Coder Social home page Coder Social logo

covuworie / nobel-physics-prizes Goto Github PK

View Code? Open in Web Editor NEW
3.0 1.0 0.0 121.23 MB

Predicting Nobel Physics Prize winners. Final project for Harvard CS109a 2017 edition https://github.com/covuworie/a-2017.

License: MIT License

Jupyter Notebook 5.24% HTML 93.14% Python 1.57% JavaScript 0.03% CSS 0.02%
nobel-physics-prizes nobel-laureates machine-learning logistic-regression svm random-forest natural-language-processing topic-modeling matrix-factorization scraping

nobel-physics-prizes's Introduction

Predicting Nobel Physics Prize Winners

And the Nobel goes to ...

alt text Illustration: Niklas Elmehad/Nobel Media (IEEE Spectrum)
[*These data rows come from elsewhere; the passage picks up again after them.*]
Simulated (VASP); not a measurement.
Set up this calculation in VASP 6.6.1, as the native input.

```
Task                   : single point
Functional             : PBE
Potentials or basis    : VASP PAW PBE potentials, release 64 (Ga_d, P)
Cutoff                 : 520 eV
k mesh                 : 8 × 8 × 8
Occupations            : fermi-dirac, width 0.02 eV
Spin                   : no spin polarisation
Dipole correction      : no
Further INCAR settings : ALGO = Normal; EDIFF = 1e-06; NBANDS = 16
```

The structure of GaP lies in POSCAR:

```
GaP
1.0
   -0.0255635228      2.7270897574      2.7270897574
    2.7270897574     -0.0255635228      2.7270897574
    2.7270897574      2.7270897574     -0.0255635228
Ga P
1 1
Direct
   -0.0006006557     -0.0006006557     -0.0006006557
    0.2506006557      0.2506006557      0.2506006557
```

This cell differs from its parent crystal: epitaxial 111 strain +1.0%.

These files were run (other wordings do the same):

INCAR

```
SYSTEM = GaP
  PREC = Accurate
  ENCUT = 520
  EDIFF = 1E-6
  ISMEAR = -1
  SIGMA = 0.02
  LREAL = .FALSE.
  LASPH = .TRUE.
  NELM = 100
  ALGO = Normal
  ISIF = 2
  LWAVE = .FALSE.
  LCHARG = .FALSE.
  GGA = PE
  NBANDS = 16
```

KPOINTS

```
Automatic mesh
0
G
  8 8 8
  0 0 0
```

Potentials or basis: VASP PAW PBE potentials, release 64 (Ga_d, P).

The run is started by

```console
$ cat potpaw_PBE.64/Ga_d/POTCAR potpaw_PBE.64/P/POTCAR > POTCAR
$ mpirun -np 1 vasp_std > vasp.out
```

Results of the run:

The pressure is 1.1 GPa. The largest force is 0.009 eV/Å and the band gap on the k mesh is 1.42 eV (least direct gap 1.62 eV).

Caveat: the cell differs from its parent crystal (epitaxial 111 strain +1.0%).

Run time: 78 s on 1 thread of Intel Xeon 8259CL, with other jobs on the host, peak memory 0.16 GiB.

Winners of the Nobel Prize in Physics 2018

Background

The Nobel Prize in Physics is widely regarded as the most prestigious award in Physics. It has been awarded to 207 Nobel Laureates between 1901 and 2017. John Bardeen is the only double Nobel Laureate meaning that 206 physicists have actually won the prize. The will of Alfred Nobel states that that the prize should be awarded to the "person who shall have made the most important discovery or invention within the field of physics". In fact, the prize can actually be awarded to a maximum of 3 people in any year and can be split for a maximum of 2 inventions or discoveries. The prize is not awarded posthumously; however, if a person is awarded a prize and dies before receiving it, the prize may still be presented.

Problem Statement

The Nobel Prize in Physics is awarded by The Royal Swedish Academy of Sciences, Stockholm, Sweden. The nomination and selection process is a lengthy and complex process taking just over a year. Three of the key stages are:

  • September - Nomination forms are sent out. The Nobel Committee sends out confidential forms to around 3,000 people - selected professors at universities around the world, Nobel Laureates in Physics and Chemistry, and members of the Royal Swedish Academy of Sciences, among others.

  • March-May - Consultation with experts. The Nobel Committee sends the names of the preliminary candidates to specially appointed experts for their assessment of the candidates' work.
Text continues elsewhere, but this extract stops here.